24.2.19

Tajikistan: Activist Forcibly Returned from Russia

Faces Torture, Politically Motivated Prosecution

Opposition figure Sharoffidin Gadoev at a meeting with his relatives in the presence of Tajik Interior Ministry officials in Dushanbe on February 15. © 2019 Tajikistan’s Interior Ministry

(New York) – Tajik and Russian officials arbitrarily detained and forcibly returned to Tajikistan a peaceful opposition activist while he was visiting Moscow, the Association of Central Asian Migrants, Association for Human Rights in Central Asia, Human Rights Watch, and the Norwegian Helsinki Committee said today. 

The activist, Sharofiddin Gadoev, is being held in Tajikistan. The government has issued a series of choreographed videos and photographs designed to show that he “voluntarily” returned. Russian and Tajik officials beat him in Moscow and on the flight to Tajikistan. Gadoev should be released and allowed to return immediately to the Netherlands, his country of legal residence, the groups said.

“No amount of staged videos or photographs will change the awful truth that Tajikistan and Russia have shamelessly flouted their international obligations,” said Steve Swerdlow, Central Asia researcher for Human Rights Watch. “Sharofiddin Gadoev was arbitrarily detained in Russia, beaten, and spirited away to Tajikistan, where he faces trumped-up charges for his peaceful exercise of freedom of expression.”

Gadoev, 33, is a member of Tajikistan’s opposition National Alliance and the former deputy head of the banned Group 24 opposition political movement. On February 15, 2019, Tajikistan’s Interior Ministry announced that he had flown from Moscow to Dushanbe of his own accord to “surrender” to authorities at the airport for various crimes. Gadoev was taken into custody when the plane landed and remains in detention. 

However, each day since, the government has displayed Gadoev in a series of orchestrated videos and photographs where he has been seen meeting with his mother, sister, and other acquaintances. In the videos, Gadoev states that he returned to Tajikistan of his own free will and denounces other opposition figures. 

But Gadoev’s relatives and other sources investigating the case told Human Rights Watch that Russian and Tajik authorities used physical force to detain him in Moscow and forced him onto the plane. They say Gadoev’s statements on camera have been made under duress through physical and psychological pressure.

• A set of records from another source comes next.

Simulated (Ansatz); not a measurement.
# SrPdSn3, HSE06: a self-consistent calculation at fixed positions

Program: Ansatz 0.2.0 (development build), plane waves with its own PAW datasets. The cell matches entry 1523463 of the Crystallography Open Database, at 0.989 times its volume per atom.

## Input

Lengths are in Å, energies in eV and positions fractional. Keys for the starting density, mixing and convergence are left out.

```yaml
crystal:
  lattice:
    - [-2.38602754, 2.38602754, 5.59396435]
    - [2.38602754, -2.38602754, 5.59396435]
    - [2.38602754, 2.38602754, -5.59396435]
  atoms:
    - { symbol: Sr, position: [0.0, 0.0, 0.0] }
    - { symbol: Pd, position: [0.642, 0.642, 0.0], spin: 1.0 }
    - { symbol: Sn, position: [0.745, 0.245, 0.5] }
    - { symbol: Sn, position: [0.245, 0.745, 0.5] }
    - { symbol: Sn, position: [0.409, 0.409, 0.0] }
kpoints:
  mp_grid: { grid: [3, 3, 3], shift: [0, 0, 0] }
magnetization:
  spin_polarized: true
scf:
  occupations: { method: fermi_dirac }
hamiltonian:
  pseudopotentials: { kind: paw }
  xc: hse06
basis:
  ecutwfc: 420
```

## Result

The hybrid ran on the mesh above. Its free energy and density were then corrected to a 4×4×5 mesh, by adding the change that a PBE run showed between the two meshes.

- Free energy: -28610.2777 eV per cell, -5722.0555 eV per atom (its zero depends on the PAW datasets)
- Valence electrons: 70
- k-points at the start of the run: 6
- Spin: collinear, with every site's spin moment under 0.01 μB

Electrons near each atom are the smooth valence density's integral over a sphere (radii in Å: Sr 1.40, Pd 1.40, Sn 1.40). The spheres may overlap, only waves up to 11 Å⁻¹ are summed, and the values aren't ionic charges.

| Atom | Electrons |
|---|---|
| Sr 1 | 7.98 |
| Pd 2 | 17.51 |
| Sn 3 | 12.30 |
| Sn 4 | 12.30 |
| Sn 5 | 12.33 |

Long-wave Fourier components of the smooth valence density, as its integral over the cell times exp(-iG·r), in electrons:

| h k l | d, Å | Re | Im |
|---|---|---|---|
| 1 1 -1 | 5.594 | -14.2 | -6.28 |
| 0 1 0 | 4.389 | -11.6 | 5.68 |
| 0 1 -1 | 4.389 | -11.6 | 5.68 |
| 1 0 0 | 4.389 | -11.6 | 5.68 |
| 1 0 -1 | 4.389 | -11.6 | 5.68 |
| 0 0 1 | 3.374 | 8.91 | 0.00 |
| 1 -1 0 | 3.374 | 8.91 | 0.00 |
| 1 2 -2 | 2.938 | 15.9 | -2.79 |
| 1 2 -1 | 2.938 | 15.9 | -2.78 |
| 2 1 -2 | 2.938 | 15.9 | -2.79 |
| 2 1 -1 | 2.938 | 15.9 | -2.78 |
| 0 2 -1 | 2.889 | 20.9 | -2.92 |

On February 19, Gadoev’s colleagues published a video recorded earlier by Gadoev in the Netherlands, in which he states:

If you see this video, it means I have been murdered, kidnapped or that I have gone missing…If I suddenly turn up on state television or on YouTube declaring that I am in Tajikistan and that I have returned of my own free will, you must not believe this. I would under no circumstance ever return to Tajikistan of my own free will.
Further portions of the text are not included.